In January, The Data Times released an early poll tracker of Virginia’s upcoming Gubernatorial election. A few months later, we temporarily shut it down due to the lack of polls being conducted at the time. Now that the race is starting to pick up, we are launching a new version of the model, which includes county projections and simulations of the election. This is our most complex plurality-vote model yet, and we intend to update it regularly alongside our Trump Approval Tracker.
Vote Share Projections
The statewide vote share projections are calculated similarly to our other models, using a weighted average of polls that takes into account recency, sample size, and pollster quality. Just as we’ve done with the introduction of any of our previous models, we’ve made small changes to how some of these variables are calculated. The Recency Score, which typically relies on an adjusted cubic equation, now also uses an exponential and linear equation (with the cubic one holding more weight). These equations are combined to form a more contextualized picture for any given time frame of polls, as some weeks will have many high-quality polls while others won’t.
Additionally, we’ve added four new polling firms to our pollster database. This includes SoCal Strategies, Roanoke College, Christopher Newport University, and Virginia Commonwealth University. Furthermore, the Sample Score has also been adjusted to the polling standard of Virginia, with mid-range polls usually having a sample size of 800. After these scores have been calculated, a final score for the survey is created based on each of these metrics. The Recency Score is the single most influential variable, followed by the Poll Score and finally the Sample Score.
County Projections
For our county projections, we apply a proportional swing from the 2021 election results to each jurisdiction. This is then automatically checked to see if the favored candidate (currently Abigail Spanberger) has been forecasted to receive greater levels of support than their party has in recent years.
Currently, county results are being cross-referenced with the results of the 2017 election. If the projection made by a proportional swing exceeds Northam’s vote share in 2017, a logistic regression tapers off the excess support to avoid overestimating Spanberger. If Earle-Sears were to take the lead, this same methodology would be used to prevent Spanberger from being underestimated in counties that don’t typically swing heavily from year to year.

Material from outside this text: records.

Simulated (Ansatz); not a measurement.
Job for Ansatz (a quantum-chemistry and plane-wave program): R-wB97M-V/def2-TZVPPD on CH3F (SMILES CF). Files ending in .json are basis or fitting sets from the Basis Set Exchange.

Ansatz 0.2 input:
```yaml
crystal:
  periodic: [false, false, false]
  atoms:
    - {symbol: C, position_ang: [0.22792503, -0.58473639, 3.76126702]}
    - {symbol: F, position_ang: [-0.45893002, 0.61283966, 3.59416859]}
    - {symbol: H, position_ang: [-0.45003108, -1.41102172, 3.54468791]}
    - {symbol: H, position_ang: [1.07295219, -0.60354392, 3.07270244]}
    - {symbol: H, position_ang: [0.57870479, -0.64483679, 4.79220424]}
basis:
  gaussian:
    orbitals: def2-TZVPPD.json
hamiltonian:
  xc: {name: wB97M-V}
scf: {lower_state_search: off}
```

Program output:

Election Simulation & Odds
To simulate the election results while adequately accounting for uncertainty, we use a modified Monte Carlo simulation. Rather than simply calculating the deviation based on the overall sample of every poll included in the model, the sample of each survey is multiplied by the poll’s score, with the sum of each product being the sample that the initial margin of error is based on. After this is calculated, the margin of error is further increased based on the time remaining until Election Day. Lastly, the vote share projections used in the simulation assume an even split in undecided voters rather than proportionally splitting them based on current projections.
Every time the forecast needs to be updated, the election is simulated 10,000 times. This number is likely to increase as we approach Election Day. And as more polls are released over the next couple of months, our methodology will naturally continue evolving. Currently, The Data Times categorizes this race as Likely Democrat. This designation indicates that although Spanberger is favored to win, a major upset could still alter the outcome. To understand how these labels are assigned, view the table below.
Categorization | Chance of Victory | Margin of Victory |
Tilt/Tossup | <64% | +0-2% |
Lean | 64-82% | +2-5% |
Likely | 82-99% | +5-14% |
Safe/Solid | >99% | >+14% |